Reflections From The Clergy | Justice reform



As we begin a new year, many of us will dream of new beginnings and second chances. We may take another shot at last year’s failed resolution. We may commit to finally get some aspect of our life in order. We may even seek out someone we have hurt so that we can repent, seek forgiveness and try to begin writing a new chapter in the story of our relationship. These are all good impulses as themes of redemption, restoration, forgiveness and second chances are key to almost every faith tradition in the world.

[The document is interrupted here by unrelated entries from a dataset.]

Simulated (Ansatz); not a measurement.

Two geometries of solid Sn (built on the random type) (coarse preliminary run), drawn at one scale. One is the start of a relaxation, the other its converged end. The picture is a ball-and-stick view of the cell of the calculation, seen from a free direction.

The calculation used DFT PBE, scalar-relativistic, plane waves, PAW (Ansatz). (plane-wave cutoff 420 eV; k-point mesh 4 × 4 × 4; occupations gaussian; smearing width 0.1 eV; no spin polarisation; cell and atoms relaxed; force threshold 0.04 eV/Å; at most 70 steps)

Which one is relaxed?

With that in mind, I think it time that people of faith take a stand for criminal justice and sentencing reform. It’s time for us to proclaim again that we believe true repentance should lead to forgiveness of sins, that restoration is God’s will for all people, and that to act as though anyone is beyond the reach of redemption is to belittle the power of God. It is time for us to make our justice system reflect those core beliefs.

In the Hebrew Scriptures, God commanded a year of Jubilee – a time when all debts would be forgiven because no debt should hold people in chains forever. However, we send some people in our society to prison for what amounts to the crime of being poor. In Illinois we can charge them for being incarcerated and send them back for failing to pay. And some of our prisons, particularly for-profit institutions, are little better than slave-labor, with inmates “paying off their debt to society” by working for pennies on the dollar to enrich corporations. Poverty should be neither a cause nor a tool for keeping people imprisoned.

But the problems of our system run deeper than that. Issues of injustice are intertwined with racism, compounded by a delight in punishment rather than rehabilitation, and cemented with a lack of faith in the inherent value of every human being and God’s will to redeem each one.

In the Christian tradition, our stories of redemption all begin with the story of one who was falsely accused and harshly punished for something he did not do. When Christ died on the cross, God said a resounding “No” to that form of judgment masquerading as justice and punishment that did not fit the offense. God’s ‘no’ shook the earth, darkened the sun, and broke open the graves so all would know that such actions were not acceptable any longer, and yet our system still resemble that one in too many ways. Those who, like Christ, challenge the system, come from an oppressed people, or do not have the proper means to mount a defense still face long odds against accusations and stiff penalties for their offenses.

Broken criminal justice systems are nothing new in the world, but faith communities have pushed back against them for millennia. In our present day, we have not done enough to tell the story of salvation – literally meaning wholeness – to the broken systems of hopelessness and poverty and systemic racism that have led to our having more people incarcerated per capita than any country in the world. If we can set a resolution in this new year, may it be to believe again in redemption, to proclaim the power of restorative justice, and to work to heal lives broken by systems of oppression. If our faith can lead us in that direction, our criminal justice system can be reformed and our communities restored to health and wholeness. Such a resolution would be a measure of faithfulness worthy of our traditions.